TextRank with Scattertext Visualisation

75 views Asked by At

I recently tried to visualize TextRank using code, but I realized that the terms in the graph are not lemmatized. Is there a way to fix the following code so that all words in textrank_df['parse'] are lemmatized? I checked the pipeline components and all required components are in place ('tok2vec', 'tagger', 'parser', 'attribute_ruler', 'lemmatizer', 'ner'), so I'm really not sure where went wrong.

import pytextrank
import spacy
import scattertext as st
nlp = spacy.load('en_core_web_sm')
nlp.add_pipe("textrank", last=True)
   
convention_df = textrank_df.assign(
    parse=lambda textrank_df: textrank_df['Combined'].apply(nlp),
)

corpus = st.CorpusFromParsedDocuments(
    convention_df,
    category_col='Response Variable',
    parsed_col='parse',
    feats_from_spacy_doc=st.PyTextRankPhrases()).build()

I tried the following code1, but it shows: AttributeError: module 'pytextrank' has no attribute 'TextRank'. I think it might be something to do with the format after this alteration.

  • code 1

    convention_df = textrank_df.assign( parse=lambda textrank_df: textrank_df['Combined'].apply(lambda x: [token.lemma_ for token in nlp(x)]))

I also tried code 2 which adds use_lemmas=True in PyTextRankPhrases() but did not work as well. The word is still presented in its original form.

  • code 2

    corpus = st.CorpusFromParsedDocuments( convention_df, category_col='Response Variable', parsed_col='parse', feats_from_spacy_doc=st.PyTextRankPhrases(use_lemmas=True)).build()

1

There are 1 answers

1
Paco On

I'm one of the authors of PyTextRank and I've tried out the code shown above.

There are some issues with the usage of scattertext in that example. I don't think the line

convention_df = textrank_df.assign(
    parse=lambda textrank_df: textrank_df['Combined'].apply(nlp),
)

would work correctly. There's no source text defined, from what I can see, and also the textrank_df variable is considered by Python as an undefined value.
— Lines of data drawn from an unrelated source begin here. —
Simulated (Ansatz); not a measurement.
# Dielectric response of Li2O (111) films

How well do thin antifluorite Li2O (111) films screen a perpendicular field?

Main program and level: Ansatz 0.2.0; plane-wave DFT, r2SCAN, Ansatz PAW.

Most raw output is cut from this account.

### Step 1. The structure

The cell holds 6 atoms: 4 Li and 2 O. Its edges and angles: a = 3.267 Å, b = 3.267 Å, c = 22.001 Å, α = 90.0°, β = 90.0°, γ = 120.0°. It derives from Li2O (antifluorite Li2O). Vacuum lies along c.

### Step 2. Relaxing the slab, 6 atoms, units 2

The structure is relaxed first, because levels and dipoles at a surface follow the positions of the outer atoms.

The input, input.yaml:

Is this code based on the example in scattertext ?https://github.com/JasonKessler/scattertext/blob/master/demo_pytextrank.py

My suggestion would be:

  1. Start with a text source which can be used in a simple spaCy pipeline.
  2. Get the PyTextRank pipeline for spaCy configured and running the way you want it to work.
  3. Then integrate into the declarative pipeline in scattertext and debug that portion.

Might also be good to ask Jason & co. from scattertext for what they'd recommend.